Nathan Lane: Robin Williams stopped Oprah from dragging me out of the closet
Nathan Lane will always remember Robin Williams for protecting him when he wasn’t ready to be open about his sexuality.
The Broadway legend, 67, recalled a moment in 1996 when they were on the press tour for their queer comedy “The Birdcage,” and Williams helped him fend off intruding questions.
Lane’s sexual orientation became a topic of conversation during an interview on the “Oprah Winfrey Show” when the Oscar winner then stepped in.
“I was not prepared at all for that,” Lane said during a chat on the “Today” show Sunday about being open with his homosexuality in public.
“And I certainly wasn’t ready to go from table-to-table and tell them all I was gay,” the “Lion King” actor and New Jersey native continued.
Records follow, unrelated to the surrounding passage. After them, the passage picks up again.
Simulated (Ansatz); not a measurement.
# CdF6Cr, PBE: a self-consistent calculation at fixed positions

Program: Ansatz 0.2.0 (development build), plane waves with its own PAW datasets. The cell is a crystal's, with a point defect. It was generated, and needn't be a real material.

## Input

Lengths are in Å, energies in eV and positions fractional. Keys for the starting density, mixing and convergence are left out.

“I just wanted to talk about finally [I] got a big part in a movie, and I didn’t want to make it about my sexuality.”
In “The Birdcage,” Williams — who died in 2014 — and Lane played a gay couple whose son is about to be married.
Tony winner Lane explained on the morning show how he knew that starring in a queer film would bring inquiries about his own sexuality — and it was “sort of unavoidable.”
However, while he knew that Winfrey, 69, wasn’t trying to out him on purpose, he recalled what he mentioned to “Good Will Hunting” star Williams prior to the interview.
“I said to Robin beforehand, ‘I’m not prepared. I’m so scared of going out there and talking to Oprah. I’m not prepared to discuss that I’m gay on national television. I’m not ready,’” Lane said.
Williams attempted to ease his anxiety.
“He said, ‘Oh, it’s all right, don’t worry about — we don’t have to talk about it. We won’t talk about it,’” Lane continued.
The famed media mogul wound up asking questions that did leave an opening for the “Gilded Age” star to talk about coming out in the future.
Questions she asked included, “How come you’re so good at that girlie stuff?” and “Are you worried about being typecast?”
Lane claimed that the late comedian “sort of [swooped] in and [diverted] Oprah, goes off on a tangent and protects me because he was a saint” and was a “beautiful, sensitive soul.”
“I just wasn’t ready to do that,” Lane disclosed. “Now you have to make a public statement about it — I was terrified … It’s great that everyone now feels comfortable but homophobia is alive and well and there are plenty of gay people who are still hiding.”
For “The Birdcage,” Lane scored a Golden Globe nomination, and the film had the seventh-highest box office for 1996, the year it was released.
A 2022 Primetime Emmy winner for his guest role in Hulu’s “Only Murders in the Building,” he is currently starring in the Broadway play “Pictures From Home.”